Point Sur Lighthouse in Big Sur, California

Point Sur Lighthouse

Big Sur, California · Est. 1889

In Brief

At the Point Sur Lighthouse near Big Sur, California, the volunteers who run the tours say the old keeper families never left the rock. They have names for them — Catherine, her daughter Pokey, Ruth — and a recording of a woman putting a child to bed.

The Full Story

The Point Sur Lighthouse sits on a 361-foot volcanic rock about 25 miles south of Monterey, California, where keeper families lived in near-total isolation for decades. The volunteers who run the tours today say those families are still keeping house.

They have names for them. There's Catherine Ingersoll, a Danish immigrant who married one of the keepers — John Ingersoll really did run the light, and the family really did live here. There's her daughter, a girl the docents call Pokey. And there's Ruth, said to be another keeper's wife, who closes the kitchen doors of the keeper's house when no one is near them.

The names come partly from a recording. When the Travel Channel's Ghost Adventures investigated the station in 2012, the docents say a recorder caught a woman's voice saying, "Pokey, go to bed," with a faint child's voice answering. Later on the same tape: "Now she wants you to go home."

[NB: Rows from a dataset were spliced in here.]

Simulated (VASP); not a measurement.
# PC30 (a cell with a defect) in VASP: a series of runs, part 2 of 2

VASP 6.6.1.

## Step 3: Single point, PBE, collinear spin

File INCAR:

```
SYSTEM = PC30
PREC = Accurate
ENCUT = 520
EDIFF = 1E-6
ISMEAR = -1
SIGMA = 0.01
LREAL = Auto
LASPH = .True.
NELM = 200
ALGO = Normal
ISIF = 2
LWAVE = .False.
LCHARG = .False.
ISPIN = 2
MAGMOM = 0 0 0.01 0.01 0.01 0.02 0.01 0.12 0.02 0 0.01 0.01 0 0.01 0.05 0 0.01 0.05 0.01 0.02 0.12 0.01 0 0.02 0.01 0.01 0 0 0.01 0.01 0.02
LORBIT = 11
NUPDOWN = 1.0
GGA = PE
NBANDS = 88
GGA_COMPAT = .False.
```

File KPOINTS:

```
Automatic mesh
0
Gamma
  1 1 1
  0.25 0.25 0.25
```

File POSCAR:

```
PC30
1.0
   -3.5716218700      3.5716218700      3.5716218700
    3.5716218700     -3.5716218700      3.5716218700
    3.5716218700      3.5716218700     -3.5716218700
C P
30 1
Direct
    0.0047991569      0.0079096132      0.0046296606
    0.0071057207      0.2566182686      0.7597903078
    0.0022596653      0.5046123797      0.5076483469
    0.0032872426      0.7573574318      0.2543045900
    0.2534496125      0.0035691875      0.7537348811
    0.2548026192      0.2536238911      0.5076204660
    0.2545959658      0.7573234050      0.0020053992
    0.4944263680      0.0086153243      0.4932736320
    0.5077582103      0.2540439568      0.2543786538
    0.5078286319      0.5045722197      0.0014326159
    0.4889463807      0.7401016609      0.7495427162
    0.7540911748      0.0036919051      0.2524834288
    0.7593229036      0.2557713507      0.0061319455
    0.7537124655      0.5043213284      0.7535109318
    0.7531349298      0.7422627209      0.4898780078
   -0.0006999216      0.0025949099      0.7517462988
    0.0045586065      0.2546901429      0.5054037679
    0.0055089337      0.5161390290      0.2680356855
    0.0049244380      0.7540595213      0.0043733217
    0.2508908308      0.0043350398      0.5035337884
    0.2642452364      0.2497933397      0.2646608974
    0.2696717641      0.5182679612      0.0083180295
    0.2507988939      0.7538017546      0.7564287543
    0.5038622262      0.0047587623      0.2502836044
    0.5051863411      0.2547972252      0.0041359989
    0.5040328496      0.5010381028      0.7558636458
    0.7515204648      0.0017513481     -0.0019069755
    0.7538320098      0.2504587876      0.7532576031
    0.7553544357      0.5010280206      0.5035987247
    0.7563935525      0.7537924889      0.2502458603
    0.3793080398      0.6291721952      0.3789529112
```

One volunteer, Sheila Fraser, says she saw a woman on a stair landing — turn of the century, hair pinned up, long puffy sleeves, a long skirt. A separate investigation in 2015 spent the night in the blacksmith's workshop and reported a child-like voice that came close and sudden a few minutes after they walked in.

The light was first lit on August 1, 1889. The Coast Guard automated it in 1972, and the resident families left the rock in the years after. The volunteers came in to restore it and run it as a state historic park, and they tell the stories on Moonlight Walks and Halloween tours that pay for the work.

The lead docent, Julie Nunes, calls the place her Shangri-La. She doesn't tell it like a haunting at all. "Nothing evil or malevolent ever happened here," she says. "These are nice ghosts." The families lived on the rock for the better part of a century. She seems to think they simply never had a reason to leave it.